Soon after the Earth formed, unique processes occurred - division into metallic core, silicate mantle and crust - which, along with surface water, made it different from the other planets in our Solar System. The formation of the early mantle was important as it consisted primarily of ferromagnesium silicate minerals, some of which contained water as an essential component (e.g. amphibole group minerals). Water-bearing magmas (molten rock) from deep in the lower mantle then rose towards the surface (being liquid, they were lighter than the surrounding solid rock) and emerged as volcanic eruptions.

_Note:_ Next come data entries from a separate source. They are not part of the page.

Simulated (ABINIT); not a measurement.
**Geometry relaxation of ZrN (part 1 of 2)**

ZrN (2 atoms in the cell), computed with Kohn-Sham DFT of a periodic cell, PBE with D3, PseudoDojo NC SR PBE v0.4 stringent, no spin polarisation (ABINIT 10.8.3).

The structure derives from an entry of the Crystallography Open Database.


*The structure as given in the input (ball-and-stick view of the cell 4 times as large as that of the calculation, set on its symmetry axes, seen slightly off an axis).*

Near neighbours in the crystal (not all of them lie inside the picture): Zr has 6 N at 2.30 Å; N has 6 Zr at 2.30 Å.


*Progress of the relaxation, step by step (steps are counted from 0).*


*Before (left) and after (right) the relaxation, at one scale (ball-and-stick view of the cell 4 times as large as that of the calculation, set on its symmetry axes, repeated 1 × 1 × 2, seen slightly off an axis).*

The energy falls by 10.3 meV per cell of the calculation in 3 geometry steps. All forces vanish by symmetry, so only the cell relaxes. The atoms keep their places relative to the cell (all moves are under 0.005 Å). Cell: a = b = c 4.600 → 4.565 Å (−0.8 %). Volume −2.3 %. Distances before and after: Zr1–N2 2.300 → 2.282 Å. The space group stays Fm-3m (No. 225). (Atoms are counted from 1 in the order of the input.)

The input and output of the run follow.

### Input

The Earth's atmosphere and hydrosphere developed from the degassing (loss of gaseous elements such as carbon, hydrogen and oxygen) of the early-formed core and mantle during this volcanic activity. In the present, abundant gases are still released from the Earth during volcanic eruptions and these are mainly composed of water (77%), carbon dioxide (12%), sulfur dioxide (7%), and nitrogen (3%), with minor amounts of hydrogen, carbon monoxide, sulfur, chlorine and argon.

The Earth can be divided into two main parts.

  • atmosphere: measured from the surface of the Earth upwards to 150 km (anything above this is called space)
  • solid Earth: measured from the surface of the Earth downwards to the core

The atmosphere

The atmosphere makes up less than one millionth of the total mass of the Earth, and contains mainly nitrogen and oxygen (99% of the total) as gases. Other important components of the atmosphere are hydrogen, carbon dioxide, and inert gases such as argon and helium.

The Earth's atmosphere and climate have changed since the Earth first formed more than four billion years ago. We know this from the geological record of the earliest known sedimentary rocks which could only have been deposited in water. Water boils above 100° C under normal atmospheric conditions. The presence of these early sedimentary rocks indicates that by four billion years ago, the surface temperature of the Earth must have cooled below 100° C. Also, some of these early sedimentary rocks are carbonate rocks (mainly dolomitic), indicating these rocks were formed in water that contained dissolved bicarbonate ions. The early atmosphere of the Earth must have contained more carbon dioxide than today's atmosphere. Currently, the early atmosphere is understood to have consisted of nitrogen, carbon dioxide, carbon monoxide, water and hydrogen.

The atmosphere is divided (measured from the surface of the Earth) into:

  • Troposphere (0 km - 13 km)
  • Ozone Layer (13 km - 25 km)
  • Stratosphere (25 km - 50 km)
  • Mesosphere (50 km - 75 km)
  • Thermosphere (75 km - 150 km)

The solid Earth

This can be divided into the:

  • Biosphere (water, organic substances and skeletal matter) - solid and liquid - and includes all forms of life (e.g. plants and animals) and their products (e.g. skeletons) both on land and in the sea
  • Hydrosphere (fresh and salt water, snow and ice) - mainly liquid, some solid - includes all forms of water
  • Internal structure of the Earth, which includes:
    • Crust (normal silicate rocks such as granite and basalt) - solid
    • Mantle (ferromagnesium-rich silicate rocks) - solid
    • Core (iron-nickel alloy) - liquid upper part and solid lower part

Structure of the Earth

Although geologists generally don't study the atmosphere, biosphere or hydrosphere, all three are vitally important in understanding geological processes, particularly weathering and erosion, and the formation of many sedimentary rocks (e.g. formation of coral reefs in shallow warm seas).